Friday 26 February 2016

Using Dividend Reinvestment Plans

    Using a Dividend Re-Investment Plan is an easy method of increasing ones position within a company over time, and a passive method of putting dividend payouts to work. DRIP's work by buying a new full share, or multiple shares of a company and/or fractional shares through the stocks dividend payments. 

    So if you are the kind of person who does not want to, or have the time to actively reinvest your dividend payouts then using a DRIP to slowly add to your positions over time may be a great way to increase your passive income without doing any extra work. Utilizing DRIP's especially helps to keep cash from sitting in your account and not working for you!


    There are technically two different kinds of DRIPs to enroll in, and the type depends on where and how you keep your shares.

1) A DRIP is the agreement between the shareholder and issuing company of the shares to pay out dividends in shares. For a true DRIP, one must first register their shares and obtain a certificate of ownership, from there any and all dividends will be used to purchase full and fractional shares of the company. Doing so makes the holder of the stocks a registered shareholder, rather than a beneficial shareholder who holds the stocks through a brokerage account or investment dealer. Getting certified requires contacting the issuing companies transfer agent which maintains the records and dividend payment, and there is usually a fee involved. Depending on the transfer agents plan, you will be either mailed a physical hard copy certificate of your share ownership, or as is becoming more common the records will be kept in electronic form.

    Once everything is filled in, registered and completed, when the next dividend payment comes you will now receive new full and fractional shares in place of cash. And the following dividend payment you will receive even more as your new shares get put to work! That is assuming of course the share price is the same; the downside of DRIPs is that you cannot control or 'time' when to put your dividends to work, the upside however is that you are automatically putting your dividends to use with no effort on your part.
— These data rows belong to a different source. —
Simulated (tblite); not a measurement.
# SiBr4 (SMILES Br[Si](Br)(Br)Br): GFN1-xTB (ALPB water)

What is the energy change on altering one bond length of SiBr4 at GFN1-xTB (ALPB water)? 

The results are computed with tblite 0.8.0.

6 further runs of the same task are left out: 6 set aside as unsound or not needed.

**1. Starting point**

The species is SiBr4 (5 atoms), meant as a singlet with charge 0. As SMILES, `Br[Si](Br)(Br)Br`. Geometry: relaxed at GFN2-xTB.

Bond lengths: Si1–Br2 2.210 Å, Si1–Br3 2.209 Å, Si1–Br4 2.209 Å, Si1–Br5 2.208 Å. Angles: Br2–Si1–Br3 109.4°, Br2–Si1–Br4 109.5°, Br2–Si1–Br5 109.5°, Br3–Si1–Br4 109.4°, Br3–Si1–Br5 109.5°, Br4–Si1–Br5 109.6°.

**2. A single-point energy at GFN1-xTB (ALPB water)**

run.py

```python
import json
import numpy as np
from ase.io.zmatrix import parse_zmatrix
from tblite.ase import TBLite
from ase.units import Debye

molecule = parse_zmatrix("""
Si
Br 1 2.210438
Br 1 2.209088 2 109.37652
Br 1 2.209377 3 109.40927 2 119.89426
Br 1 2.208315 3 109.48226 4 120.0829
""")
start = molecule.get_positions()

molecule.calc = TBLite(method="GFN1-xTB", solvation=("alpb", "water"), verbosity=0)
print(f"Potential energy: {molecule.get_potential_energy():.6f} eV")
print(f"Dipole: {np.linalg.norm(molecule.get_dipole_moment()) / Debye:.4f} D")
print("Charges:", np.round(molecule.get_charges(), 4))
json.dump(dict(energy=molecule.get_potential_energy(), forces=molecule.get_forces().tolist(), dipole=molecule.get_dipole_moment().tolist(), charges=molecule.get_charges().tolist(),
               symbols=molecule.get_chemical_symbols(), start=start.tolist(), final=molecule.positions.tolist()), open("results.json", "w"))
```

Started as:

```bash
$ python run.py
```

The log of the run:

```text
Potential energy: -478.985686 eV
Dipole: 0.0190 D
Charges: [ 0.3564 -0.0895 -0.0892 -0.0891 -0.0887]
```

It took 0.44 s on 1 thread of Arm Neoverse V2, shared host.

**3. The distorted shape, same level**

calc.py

2) Synthetic Drips work in a similar manner to the previously described DRIP, and are administered through your brokerage who hold your stocks for you in your name. Because the brokerage is holding the stocks in your name, rather than you actually being the registered certificate holder, there are two notable differences with using SDRIP over a DRIP.

    - The first difference is that you will only receive full shares, with any remaining dividends deposited as cash. For example if shares of company X trade at $10, and your dividend payout was $25, you would get 2 shares and $5 added to your account.

- The second difference, as you may have noticed from the example is that shares from a SDRIP are bought on the day that the dividends are received, at market price. They do not get the benefit of the companies DRIP plan discounts, since the brokerage is paying you the shares instead of the issuing company.

    Participating in a SDRIP still gives you the benefits of automating and getting to grow your stock positions with minimal effort. Also, since this DRIP is administered through the Brokerage, you are able to happily DRIP away even when the stocks company does not have a formal dividend reinvestment plan.

    Either from of DRIP is easy to use within a registered savings account, simply DRIP and forget. However, when used in a non-registered account you will need to keep track of your adjusted cost basis of your positions, because if/when you sell your shares you will have multiple shares bought at different prices for capital gains or losses when filing your income tax.